I couldn’t think about you turning one until now, because I was so caught up in learning how I fit into this new world of motherhood. But now the time is here and while I feel like I’m ready for this, a part of me is aching to keep you that fuzzy-haired infant forever.
I didn’t think I could love you more than that moment you were placed on my chest, immediately stopping your crying to stare at me in the shock of being born. I didn’t think my heart could hold any more love for you than right then and there. But every single day, I find myself loving you more than the last. How is it possible to love you this much?

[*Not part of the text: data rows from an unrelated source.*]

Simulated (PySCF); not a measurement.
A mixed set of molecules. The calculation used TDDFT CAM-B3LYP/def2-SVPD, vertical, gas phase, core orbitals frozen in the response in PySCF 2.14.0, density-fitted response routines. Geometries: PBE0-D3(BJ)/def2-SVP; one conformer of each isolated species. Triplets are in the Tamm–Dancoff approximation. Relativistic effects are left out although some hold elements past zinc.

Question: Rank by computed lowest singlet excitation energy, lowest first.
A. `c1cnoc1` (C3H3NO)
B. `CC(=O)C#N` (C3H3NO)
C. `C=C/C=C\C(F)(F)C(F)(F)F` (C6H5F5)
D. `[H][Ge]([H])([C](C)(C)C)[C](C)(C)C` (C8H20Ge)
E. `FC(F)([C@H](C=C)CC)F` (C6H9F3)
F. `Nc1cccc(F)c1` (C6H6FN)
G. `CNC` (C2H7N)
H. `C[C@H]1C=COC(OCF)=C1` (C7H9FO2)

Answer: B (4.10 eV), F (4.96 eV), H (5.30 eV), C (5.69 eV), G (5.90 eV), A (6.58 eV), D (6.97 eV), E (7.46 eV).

You’ve taught me so many lessons about myself, like how I really could handle getting my stomach sliced open with a scalpel because it meant I got to meet you (I didn’t think I could go through with it.) And I admit, I still struggle with patience, like that day you screamed at me for five hours straight and I wanted to stick nails in my ears. But I’m trying.
Thank you for forgiving me every time I forgot to burp you, or when I didn’t realize you actually had really bad gas. I just thought you were being a jerk.
Being a mom is both familiar and nothing like I envisioned. Before you, I never really got comfortable holding another baby. It’s like I just couldn’t make them fit. But you, cradling you in my arms in those early days was like finding the missing piece of the puzzle. Your tiny body fit into the crook of my body like it was always supposed to be there, just lost for awhile. I wondered how I was ever going to know what to do with you when I brought you home. But to my surprise, we settled into a routine and I found myself going with the flow of new motherhood.
And that’s just it. You’re determined to grow up and I desperately want to keep you little.
When I was pregnant with you, I was scared I was going to screw this whole thing up, you know. And I do, as I’m sure you realize. I screw up every single day. But being your mom has been the biggest blessing ever to have happened and I still don’t know what I did to deserve you.
But that’s not to say the past year has been without struggle. I hope you get to realize this for yourself someday, but babies are hard, my love. They poop a lot and they make piles of laundry and sometimes you have no idea what to do with them so you just cry. And I don’t think I have slept through the night for going on two years now. Because you still want to nurse and be close to me at night and like most requests you demand, I haven’t figured out how to say no to you.
There have been a lot of good memories, though. The first time you smiled, really smiled at me. Your first belly laugh. The first time you got to swing at the playground. When you finally understood the concept of me chasing you, and then you wanted to play chase all the time. My first Mother’s Day with you, after the heartache of waiting so long to have a baby to hold.
You won’t remember these moments, but I will. Like the time I witnessed you roll over for the first time after working so hard at it. Same with crawling. Walking. No matter how many times you failed, or fell backwards, you tried again and didn’t let those setbacks keep you from the bigger picture. I hope you keep this determination your whole life.
And that’s just it. You’re determined to grow up and I desperately want to keep you little. What a conundrum, right? No one realizes how fast a year can go, until they celebrate their child’s first birthday. Tomorrow, we will celebrate you, and give you presents, and sing “Happy Birthday.” But tonight, as I rock you, I will allow myself to cry a little. For the baby I am saying goodbye to, and for the last year you gave me. I’ll cry because your very existence gives me joy so profound that all the laughter in the world can’t touch it.
I hope you always know how much I love you. How incredible you are. You’ve taught me how to see the world differently, through your eyes. Let’s always stop and pick up that leaf in the yard, and belly laugh when we sneeze. My life is so much better with you in it.